Halftime - Chargers 14, Chiefs 0
Quarter Three
The Chiefs get another chance at redemption, but have a longer road this time having to start at their own 13-yard line. With respect to this, they decide to pave that road with Barry Word runs, the first two netting them six yards. On 3rd-and-4, Okoye is wisely given the ball, and relatively busts loose for 11 yards for a fresh set of what are called 'downs' in American football. Due to his success so far, Okoye is entrusted to block for Word on the next two plays which net a total of -1 yard. On 3rd and 11, Okoye is on the sideline asking if he can leave to do another poster shoot while Word only gains three yards. This initiates a Bryan Barker punt, and the Kansas City special teams are able to trap Lewis at his own 7-yard line. Schottenheimer is given the early-season Coach of the Year award for this play.
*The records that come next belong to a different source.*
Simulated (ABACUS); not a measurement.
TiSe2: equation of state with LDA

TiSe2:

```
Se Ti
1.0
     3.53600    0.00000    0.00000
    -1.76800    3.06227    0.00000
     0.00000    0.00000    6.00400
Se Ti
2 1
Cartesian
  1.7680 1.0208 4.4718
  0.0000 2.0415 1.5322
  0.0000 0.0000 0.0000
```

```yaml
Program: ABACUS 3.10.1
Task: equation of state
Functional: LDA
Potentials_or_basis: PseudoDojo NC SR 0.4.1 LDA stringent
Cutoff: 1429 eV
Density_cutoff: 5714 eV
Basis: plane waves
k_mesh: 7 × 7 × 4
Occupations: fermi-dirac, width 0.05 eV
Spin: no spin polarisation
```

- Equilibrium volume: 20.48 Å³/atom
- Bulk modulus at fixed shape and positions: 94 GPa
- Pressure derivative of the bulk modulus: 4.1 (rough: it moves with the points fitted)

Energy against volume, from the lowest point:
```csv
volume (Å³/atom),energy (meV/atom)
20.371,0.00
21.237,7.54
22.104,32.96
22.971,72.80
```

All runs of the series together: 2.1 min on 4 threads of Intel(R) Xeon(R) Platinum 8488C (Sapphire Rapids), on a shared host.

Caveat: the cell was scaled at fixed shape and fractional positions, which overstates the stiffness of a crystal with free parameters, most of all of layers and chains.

The crowd goes wild to see Marion Butts take his third carry of the game for a total of 2 yards up the middle. Tolliver, looking a bit pale and now sporting a pair of Ray-Bans®, throws a bad pass into coverage, and is dutifully intercepted by Dino Hackett who returns it to the San Diego 5-yard line.
We interrupt this National Football League game to inform you that a record has been broken for most interceptions in a game by two men who would never have those names in real life.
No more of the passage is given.